[NCAP-Discuss] [Ext] Re: Draft final Study 1 report

Wed Apr 29 20:27:59 UTC 2020

On 2020-04-28 20:17, Karen Scarfone wrote:

> Here are my responses to your questions. I've copied the text of your
> original email below for reference.

Thanks for the prompt response Karen, comments inline!

> 1. I stated in the report that "there does not appear to be any recent
> academic research into the causes of name collisions or name collision
> mitigation strategies." You disagreed with that and cited nine
> examples of recent work. One was a 2020 posting to the NCAP mailing
> list from Jeff Schmidt about corp.com. One was a blog posting from
> 2019 on how pen testers can take advantage of name collisions. The
> other seven examples are from 2017 or earlier. Perhaps you and I are
> interpreting "recent" differently, but you haven't provided any
> examples of academic (or industry) research into name collisions from
> the past three years, and all the examples except the pen tester blog
> posting were already reviewed for the draft report. Would it be
> clearer if I reworded my statement to say, "There does not appear to
> be any academic or industry research during the past three years into
> the causes of name collisions or name collision mitigation
> strategies"?
> 
> 2. I based my assertion about finding the causes for name collisions
> on evidence from previously identified causes. Sections 3.5 and 3.6 of
> the draft report contain most of this information. Causes mentioned
> include:
> * Shortened name usage
> * Search list processing
> * User error and misconceptions
> * Client software misconfiguration
> * Browser prefetching
> * Third-party applications or plug-ins
> * Web crawlers
> * Malware
> * Web Proxy Auto-Discovery (WPAD) protocol
> * Expired registrations
> * Intentional acquisition of colliding names

As noted on the call a moment ago, IF you're not doing honeypotting to 
qualify risks then you could at least look at the labels to determine 
the riskiness of some strings.  This is what Duane Wessels did in the 
mid 2000s, what Interisle did thereafter at scale, and what Verisign, 
JAS, and others did subsequently.  There are some techniques that can 
improve identifying these risky / unicorn strings considerably, to 
include this work from November 2017, which I certainly consider as 
recent, especially since this WG started in 2018, IIRC:

Client-side Name Collision Vulnerability in the New gTLD Era: A 
Systematic Study
https://dl.acm.org/doi/pdf/10.1145/3133956.3134084

But that also doesn't mean earlier work didn't allow ICANN Org or others 
to "test" strings for riskiness proactively v. hoping to break 
("interrupt") things during an initial delegation to notify potentially 
impacted parties.  Interisle did that what at ICANN's direction and it's 
well understood, IMO.

Furthermore, most of the riskiest classes of attacks where MitM and the 
like can occur are employing service discovery protocols where the 
labels are detectable at the root level (Today at least -- although 
QNAME minimization is in fact having a _significant impact on visibility 
at the root, which is something else that has changed now and impacts 
any analysis considerably).

> There is no evidence that there's a single root cause of most name
> collisions. The evidence is overwhelming that there are many root
> causes, and that the types of root causes in the list above are not
> ones you would identify by analyzing datasets. Datasets might give you
> a starting point, but most of the analysis work would need to be
> carried out on a case-by-case basis outside those datasets. But I
> don't see any evidence that there's a substantial number of
> unexplained name collisions happening, let alone causing problems.
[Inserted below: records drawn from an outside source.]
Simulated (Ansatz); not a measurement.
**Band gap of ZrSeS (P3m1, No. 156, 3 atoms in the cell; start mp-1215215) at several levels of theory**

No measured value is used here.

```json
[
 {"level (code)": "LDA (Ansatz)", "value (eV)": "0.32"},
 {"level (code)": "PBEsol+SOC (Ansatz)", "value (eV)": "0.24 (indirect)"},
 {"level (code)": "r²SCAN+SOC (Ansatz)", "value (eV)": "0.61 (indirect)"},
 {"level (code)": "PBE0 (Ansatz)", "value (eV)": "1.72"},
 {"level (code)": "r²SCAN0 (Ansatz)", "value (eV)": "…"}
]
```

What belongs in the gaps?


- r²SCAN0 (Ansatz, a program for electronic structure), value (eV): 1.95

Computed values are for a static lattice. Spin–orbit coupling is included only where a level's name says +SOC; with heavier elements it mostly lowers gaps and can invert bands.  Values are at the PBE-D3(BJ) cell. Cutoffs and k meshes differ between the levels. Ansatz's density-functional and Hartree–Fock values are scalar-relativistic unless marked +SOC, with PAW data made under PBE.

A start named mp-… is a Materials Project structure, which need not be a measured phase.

I don't agree with this wholesale - especially for the class of service 
discovery protocols like WPAD and the thousands of others can be 
identified specifically through the QNAME, are are arguably the 
riskiness because someone is looking for a service to rendezvous with.  
I think you could just apply a framework like the one above and do it 
tomorrow and set some unacceptable thresholds and unless someone wants 
to do outreach then consider some bar as too risky - Interisle had this 
mostly right I think but the fact that 1000+ strings needed to be 
delegated to enable business plans "complicated things", IMO.

> 3. Regarding controlled interruption, Jeff Schmidt's email
> (https://mm.icann.org/pipermail/ncap-discuss/2020-April/000282.html)
> already said much of what I was going to say. Controlled interruption
> has been highly effective at mitigating name collisions--there's
> overwhelming evidence of that--and that encompasses all current root
> causes. Unless a major new root cause is identified that controlled
> interruption can't effectively mitigate, I do not see the need to
> study mitigation strategies other than controlled interruption. I
> don't even know *how* you would study mitigation strategies unless you
> know which root cause needs to be addressed and how controlled
> interruption is insufficient. I will state this more clearly in
> Section 6 of the report.

Warren and I both commented on this on the call.  I'm till of the 
opinion that controlled interruption has provided some value, but It's 
brute force, inherently reactive, ignores full classes of places where 
signal will never make it to the client / user, and doesn't allow any 
proactive feasibility for delegation "test" (to borrow from Neuman) to 
yield any useful data a priori or other insights prior to delegation.

Thanks,

-danny